The following editorial appears in today’s Australian newspaper:
Cheap “dissent” enables global anti-Semites
WHILE Winston Churchill will always be remembered for staring down the Nazis, a recent discovery by a Cambridge academic suggests the wartime prime minister’s attitudes towards Judaism were not perfect either. In a never-published 1937 essay entitled, “How the Jews Can Combat Persecution”, Churchill complained that cheap Jewish labour was “taking employment away from English people”, adding that despite terrible persecution “the Jew is different. He looks different. He thinks differently . . . He refuses to be absorbed”.
But while some will say Churchill’s comments were simply a reflection of his time – and in his defence he also urged Britons to fight “evil” Jewish persecution – the more disturbing thing is how such attitudes continue to reflect a contemporary European culture where anti-Semitism can sometimes lurk just under the surface of society. When in 2001 the French ambassador to the UK made an off-the-cuff remark calling Israel a “shitty little country”, he was articulating a feeling that is commonly seen and heard throughout Europe whether in immigrant ghettoes or at posh dinner parties. And while in Europe opposition to Israel is largely cloaked in strategic cowardice – Western support for a Jewish state only makes us a target for Islamic terrorism – across the Middle East all the demented ancient fantasies of anti-Semitism, from blood libel to the Protocols of the Elders of Zion, are still given wide airing.

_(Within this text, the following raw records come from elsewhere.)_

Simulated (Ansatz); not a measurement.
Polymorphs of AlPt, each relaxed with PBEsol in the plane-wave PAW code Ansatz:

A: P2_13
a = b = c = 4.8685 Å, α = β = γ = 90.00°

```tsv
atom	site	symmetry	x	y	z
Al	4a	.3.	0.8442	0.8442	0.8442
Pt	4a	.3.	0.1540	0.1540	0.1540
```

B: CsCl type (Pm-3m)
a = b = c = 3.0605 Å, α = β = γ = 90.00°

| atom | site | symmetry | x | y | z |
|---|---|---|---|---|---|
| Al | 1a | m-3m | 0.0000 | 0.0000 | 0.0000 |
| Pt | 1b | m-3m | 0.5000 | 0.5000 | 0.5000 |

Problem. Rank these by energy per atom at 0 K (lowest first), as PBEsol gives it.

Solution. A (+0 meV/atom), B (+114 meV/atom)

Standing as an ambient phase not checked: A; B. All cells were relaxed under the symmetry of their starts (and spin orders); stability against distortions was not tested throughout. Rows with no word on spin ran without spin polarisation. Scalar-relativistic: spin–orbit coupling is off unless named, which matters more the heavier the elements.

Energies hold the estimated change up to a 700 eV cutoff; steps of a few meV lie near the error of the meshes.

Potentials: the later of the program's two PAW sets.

All of this is useful to bear in mind given news of the formation of Independent Australian Jewish Voices, which claims to “dissent” from the supposed uniformity of opinion among high-profile Australian Jews on the subject of Israel. Yet even as IAJV purports to take the moral high ground it promotes a dangerous moral equivalence between Israel, a legally sanctioned state created by the UN, and its neighbours who have since its birth repeatedly tried to push it into the sea. And we wonder what controversial Israeli actions they feel they are not allowed to disagree with. Yitzhak Rabin’s signing of the Oslo Accords, which enshrined the principle of land for peace only to be roundly violated by the Palestinians? The growth of the Kadima party, which was formed by no less a hawk than Ariel Sharon and is predicated on giving up territory for security, and which is now the largest party in Israel? Likewise their wilfully naive analysis of Israeli-Arab relations ignores the reality of Middle Eastern geopolitics and the bloody struggle between Sunni and Shia Islam. Iranian dictator Mahmoud Ahmadinejad’s antagonistic comments towards Israel have failed to provoke uproar in Europe. But Iran’s nuclear ambitions have lifted tensions throughout the Middle East and forged a new level of co-operation between Saudi Arabia and Israel. Certainly, Israel is not without sin. But it is a democracy that has voted repeatedly for peace and coexistence. This will not be possible until its enemies come to the same conclusion.







All of which goes to show that a lot of work will have to be done to get anything like a balanced reflection on Israel/Palestine from the editorial writers at The Oz. But I am encouraged by their felt need to disparage IAJV; they must be worried about the prospective emergence of a credible alternate view.
Precisely when did Israel vote for peace and co-existence pray tell?
Was it in 1947 when they enacted David Gruen’s ethnic cleansing plan and pushed over 750,000 Palestinians into the sea, bulldozed or blew up 531 towns and villages, destroyed 3 million acres of land and crops and then decided they had won a big war against the non-existent marauding arabs?
What about 1956 when they joined in the bizarre plot over the Suez Canal with Britain and the French and wrote the plan of the spontaneous war on a cigarette packet the week before the spur of the moment attack?
Or how about 1967 when a Palestinian academic and priest has written that Israel’s IAF flew over all the arab nations on 5 June and blew up all their air capacity and then launched a land strike the next day among all the confusion?
Or 1973 where Uri Avnery graphically outlines how Israel provoked the Syrians and then wondered why they actually fought back?
How about that they have been told since 1948 that the Palestinians have an inviolable right to return so they build bigger walls around them?
Lebanon invaded, people slaughtered in their thousands, the Khiam torture chambers, the phalangist collaborator killing machines in Sabra and Shatila.
And the latest attack on Lebanon planned in January - March 2006 and just waiting for a pretext.
Jesus, I would hate to know what Israel would do if they didn’t just want peace.
I fail to understand why Ahmadinejad is a ‘dictator’? Is it ignorance or do these people just lie reflexively?
Perhaps because the correct Farsi translation’s has been reported there, rather than the debunked version about Israel being wiped off the face of the map.
my brief dip into middle east history suggests that israel started off by invasion. jews were less than 20% of the palestine population when clandestine armies called ‘irgun’ and ’stern gang’ began adjusting this ratio with guns and bombs.
since then, fatah and hamas have been trying to get their native land back. it suits the west to support israel so fatah and hamas are terrorist organizations rather than liberation fighters.
the situation is bleak for palestinians, yet there is some cause for hope: the west supported the equally illegitimate regimes of apartheid in south africa and rhodesia for a long time, yet finally withdrew recognition. in any event, when the zionists have taken your land, your home, your family, resistance unto death comes easily.
the zionists have no choice, for them too, it is win or die. so there can be no peace until israel is dissolved and a secular state of palestine is born.